Predict, Not Just Respond

Inventory, Revenue or Cost?

Revenue vs Cost

Inventory generates revenue as long as it is moving! If it does not, then it becomes a cost item. So, the basic issue is how to make it move or as they say “turn.” Lack of inventory at the right time means loss of revenue and potentially loss of market share. In the absence of a crystal ball there are many ways to increase the speed of moving inventory. The faster it moves the more revenue and less cost. Our underlying assumption is that there is demand but we are not certain about when, where and for what mix of products. Postponement strategies have been around for a long time and they have proven to be very effective. However, with the increased complexity in product configurations, distribution locations and fluctuations in demand, it is not enough. Another strategy is having the ability to react faster to the market place. This can be done by having planning systems, not just S&OP but also S&OE, to react in real-time to changes in demand and ensure on-time deliveries by reconfiguring the plans and schedules. Given tens of millions of variables in making such decisions, only systems have the capability to perform such an operation and deliver near-optimal results. As good as your planning system might be you are still at the mercy of your suppliers and how fast they can react! Unless you have had a chance to predict a big surge in demand, you may not have the necessary ingredients to make the needed end items! Needless to say, that the faster you can execute (react) the less planning is needed. Thus, reducing inventory buildup and constantly moving the inventory.

we are now at a point to be able to improve the behavior of the forecasting algorithms by making observations about the algorithms themselves.
MEIO is basically a search strategy that formulates the likelihood of what inventory is needed at what point in the supply chain given the past patterns.

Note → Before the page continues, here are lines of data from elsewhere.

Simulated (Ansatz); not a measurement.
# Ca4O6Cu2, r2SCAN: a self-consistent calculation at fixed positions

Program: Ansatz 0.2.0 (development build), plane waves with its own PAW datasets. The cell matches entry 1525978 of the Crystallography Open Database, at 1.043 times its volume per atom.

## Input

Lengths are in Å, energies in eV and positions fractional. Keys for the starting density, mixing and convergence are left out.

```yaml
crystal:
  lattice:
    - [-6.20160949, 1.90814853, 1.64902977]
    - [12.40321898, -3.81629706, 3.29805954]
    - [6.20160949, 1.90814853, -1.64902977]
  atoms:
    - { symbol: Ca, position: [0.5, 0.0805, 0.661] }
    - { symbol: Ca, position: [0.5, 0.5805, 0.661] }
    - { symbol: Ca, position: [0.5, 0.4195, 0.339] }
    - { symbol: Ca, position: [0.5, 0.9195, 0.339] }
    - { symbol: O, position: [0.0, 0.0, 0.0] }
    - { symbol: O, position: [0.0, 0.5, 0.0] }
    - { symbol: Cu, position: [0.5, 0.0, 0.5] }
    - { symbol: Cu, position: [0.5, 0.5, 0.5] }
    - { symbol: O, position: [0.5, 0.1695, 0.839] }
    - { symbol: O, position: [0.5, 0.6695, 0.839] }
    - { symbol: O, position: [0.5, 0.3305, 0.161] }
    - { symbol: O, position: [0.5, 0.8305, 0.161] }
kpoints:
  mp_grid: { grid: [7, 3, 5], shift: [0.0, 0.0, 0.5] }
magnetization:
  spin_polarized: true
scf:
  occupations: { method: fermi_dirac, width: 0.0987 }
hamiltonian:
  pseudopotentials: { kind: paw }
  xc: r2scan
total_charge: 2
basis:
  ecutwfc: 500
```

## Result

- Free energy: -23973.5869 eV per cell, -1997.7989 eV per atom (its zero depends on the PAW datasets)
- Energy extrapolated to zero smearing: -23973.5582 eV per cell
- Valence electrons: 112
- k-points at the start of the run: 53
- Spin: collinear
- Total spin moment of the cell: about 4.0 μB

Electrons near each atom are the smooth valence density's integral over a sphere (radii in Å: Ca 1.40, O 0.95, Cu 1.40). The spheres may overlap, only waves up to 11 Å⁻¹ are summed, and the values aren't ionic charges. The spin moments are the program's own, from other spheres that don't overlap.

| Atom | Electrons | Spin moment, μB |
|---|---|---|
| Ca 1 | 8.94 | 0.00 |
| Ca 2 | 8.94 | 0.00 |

So, what options do we have? In recent years, better demand planning and forecasting has helped to make good predictions of what is needed and how much inventory is needed where and when. More importantly, we are now at a point to be able to improve the behavior of the forecasting algorithms by making observations about the algorithms themselves. In other words, self-optimizing algorithms! By making observations about the goodness of forecasts regarding different products and different policies, we can find patterns of behavior using machine learning techniques, that can help us to always select the best policy and the best algorithm to deliver the best forecast every time. This is done by the use attributes and attribute-based planning. By examining many attributes of regions, weather, locations, product options, etc. we can uncover patterns of behavior that are hidden and not visible to humans. This strategy when augmented by Multi Echelon Inventory Optimization (MEIO) can yield highly accurate predictions of how much inventory is needed where and when for each SKU.  Unlike forecasting algorithms, it looks at commonality of products at every stage of the supply chain and examines the tradeoff between on-time delivery (Revenue) and cost. In the process millions and millions of variables are examined to deliver highly accurate results that can save companies tens of millions of dollars in unused inventory at the same time improving the on-time delivery performance.